Overview

Goal: Figure out a way to find players that are high performing but maybe not highly paid that you can steal to get the team to the playoffs!

Details:

  • Determine a way to use clustering to estimate based on performance if players are under or over paid, generally.
  • Then select three players you believe would be best your team and explain why.
  • Provide a well commented and clean (knitted) report of your findings that can be presented to your GM. Include a rationale for variable selection, details on your approach and a overview of the results with supporting visualizations.

Read in Data, Merge Data

We first imported all of our data and merged our two data sets. We also want to clean the dataset to exclude any rows that have NA’s or any duplicate players. We also want to normalize the variables we are interested in looking at.

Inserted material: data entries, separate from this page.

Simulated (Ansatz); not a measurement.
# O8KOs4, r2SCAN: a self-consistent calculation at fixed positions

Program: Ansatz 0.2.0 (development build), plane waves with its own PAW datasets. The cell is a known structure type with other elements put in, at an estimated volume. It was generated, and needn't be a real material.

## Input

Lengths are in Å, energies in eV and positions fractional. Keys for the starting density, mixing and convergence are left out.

Examine Relationship Between Variables and Salary to Narrow Down Features

We can see with all three of the plots below that each of these three variables: points scored, minutes played, and age all correlate well with salary. Because of this we want to use these variables to create our clusters.

Begin Clustering with K = 2

Began clustering with K = 2, to see how it performs. Will eventually consider running more clusters after examining elbow and Nbclust methods.

Visualizing Output for K = 2

Want to visualize what our two clusters for salary look like across three pointers and minutes played. From here we can see that those dark blue ones in the top right are the players we may be interested in recruiting to play for us because they are scoring a lot of threes and playing a lot of minutes, however are still getting paid on the lower end of the payscale.

Visualizing in 3D K = 2

We also want to view this in 3D so we can look at our third variable which is age and see how that impacts minutes played and three pointers scored and see if it gives us additional information on which players we should consider underpaid.

Assessing How Good our Clustering Was

We see from this that our variance accounted for by clusters is .44.We will use this to compare this when we use other N’s.

## [1] 0.4448182

Running Elbow Method to assess if there is better K

We want to run the elbow method to assess if it would be worth it to use another K value besides 2. We can see from here that at K = 3, we start to see a way more significant diminish in return. Thus, it may be worth it to bump our K up to 3, however it doesn’t seem to make a huge increase in inter-cluster variance/total variance after K = 3.

Run NbClust to see what they believe to be best K

We also want to look at NbClust to see which methods recommend which number of clusters. When we look at the histogram here we can see that K = 2,3, and 5 are the most frequently suggested number of clusters. Because we have already done K = 2, and according to the elbow method we saw diminishing return after 3, my suggestion would be to also run K = 3 and see if we can gather additional insights from three clusters.

Compare 2 Clusters with 3 Clusters to see which is better

In the steps below I repeat our first few steps, however now using K = 3. Then we will re-plot and re-visualize in order to pick the players in which we believe to be underpaid that we should consider recruiting for the wizards.

Visualize ouput K = 3

Assessing how good our clustering was K = 3

As expected, we see higher variance accounted for by clusters when using K = 3, versus K = 2.

## [1] 0.6212126

Conclusions

1. Donovan Mitchell - Utah Jazz

2. Trae Young - Atlanta Hawkes

3. Luka Dončić - Dallas Mavericks

Ultimately, after looking at our visualizations my suggestion would be to recruit Donovan Mitchell from the Utah Jazz, Trae Young from the Atlanta Hawkes, and Luka Dončić from the Dallas Mavericks. I’ve selected these three players after the rigorous clustering process above. These are our best choices of players because they are high performing, yet underpaid. From our visualizations we can see that these players are playing a lot of minutes and are scoring a lot of pointers, but are getting paid relatively low amounts in comparison to other top performers. This also holds true for their age being relatively young in terms of all of our players. Thus, after this clustering exercise it is true that our best bet of making it to the finals this year is to recruit these players to the Wizards.